As one of the organizers as well as the speaker at an academic conference, Abe delivered his presentation, titled “The Groundwork for Protecting Nature – From a Japanese Point of View”. In the public talk, the Japanese scholar focused on how to lay new groundwork for the protection of nature. He referred to the Japanese traditional view of nature and to some 17th century Japanese thinkers. Instead of supporting “cultural particularism”, he showed some similarities between Western and Japanese ways of philosophical thinking.
Abe argued that kids are not the sole and direct object of education. “Some of my friends work in big enterprises that may work against environmental protection. Their kids asked what their parents are doing to nature after learning [about environmentalism] from schools, which made my friends reflect. If children learn about nature, they will teach their parents. It could spread by kids and slowly change our society.”
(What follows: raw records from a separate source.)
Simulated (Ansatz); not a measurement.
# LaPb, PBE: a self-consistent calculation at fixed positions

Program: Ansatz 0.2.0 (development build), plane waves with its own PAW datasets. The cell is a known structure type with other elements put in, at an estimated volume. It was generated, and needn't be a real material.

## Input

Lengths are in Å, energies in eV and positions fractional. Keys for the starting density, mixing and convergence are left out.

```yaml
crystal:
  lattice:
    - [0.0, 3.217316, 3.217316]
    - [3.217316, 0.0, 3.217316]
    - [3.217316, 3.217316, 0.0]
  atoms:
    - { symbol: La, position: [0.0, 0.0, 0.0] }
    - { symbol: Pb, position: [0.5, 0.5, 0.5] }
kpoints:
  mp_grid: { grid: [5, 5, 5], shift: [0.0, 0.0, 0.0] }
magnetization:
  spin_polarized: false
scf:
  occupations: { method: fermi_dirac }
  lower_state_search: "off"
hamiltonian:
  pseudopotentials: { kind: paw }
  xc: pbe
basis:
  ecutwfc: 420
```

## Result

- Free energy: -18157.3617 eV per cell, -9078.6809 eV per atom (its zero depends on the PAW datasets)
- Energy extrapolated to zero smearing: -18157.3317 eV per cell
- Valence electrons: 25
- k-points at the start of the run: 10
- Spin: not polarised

Abe is an Associate Professor at the Graduate School of Human and Environmental Studies, Kyoto University in Japan, specializing in philosophy and environmental ethics.
Concerning nuclear pollution, Abe told the Times that no remarkable progress has been made in Japan, even though two years had passed. And he believed the “unpredictability” of nuclear impact is harmful to human beings, which could also be applied to the current nuclear threat from North Korea. “I worry that the future generation will suffer. The impact of nuclear pollution from natural disasters and from nuclear tests may vary at different levels, while they make no difference in harming human beings and nature,” he stated.
An academic forum entitled “Nature, Time, Responsibility” concluded yesterday at the Library of the University of Macau (UM). The three-day event, which began last Friday, examined the relationships among the three concepts comprising its title.  According to the organizer, irreparable environmental degradation, loss of biodiversity, and climate change confront us on a daily basis with moral questions.
Scholars from the United States were also speakers at yesterday’s conference. Trish Glazebrook, from the University of North Texas, shared the impact of wind power projects on a community in the Indian province of Andra Pradesh. By exhibiting some pictures she took, the scholar showed what climate change could do to people’s lifestyles.

ABE proposes recycling model

The Japanese are known as well-educated citizens who are doing well in terms of environmental protection. At least that’s how they’re presented in the media by classifying different types of waste. Hiroshi Abe, however, told the Times yesterday that not every place follows such habits; some just “throw it (garbage) away without classification,” just as in Macau. From the scholar’s point of view, recycling is not the best way to tackle the problem of rubbish. “Of course, I do not support just throwing it away. But neither  am I a supporter of waste recycling,” he told the Times. “If we are doing too well in recycling garbage, people will dispose of things without feeling guilty. But waste can not be 100 percent recycled,” he explained. What he proposed instead was the model of “small production – small consumption - small amount of garbage”. Admitting the model might be an ideal, Prof. Abe said for larger regions, such as China, they could execute it first in states, cities or smaller units.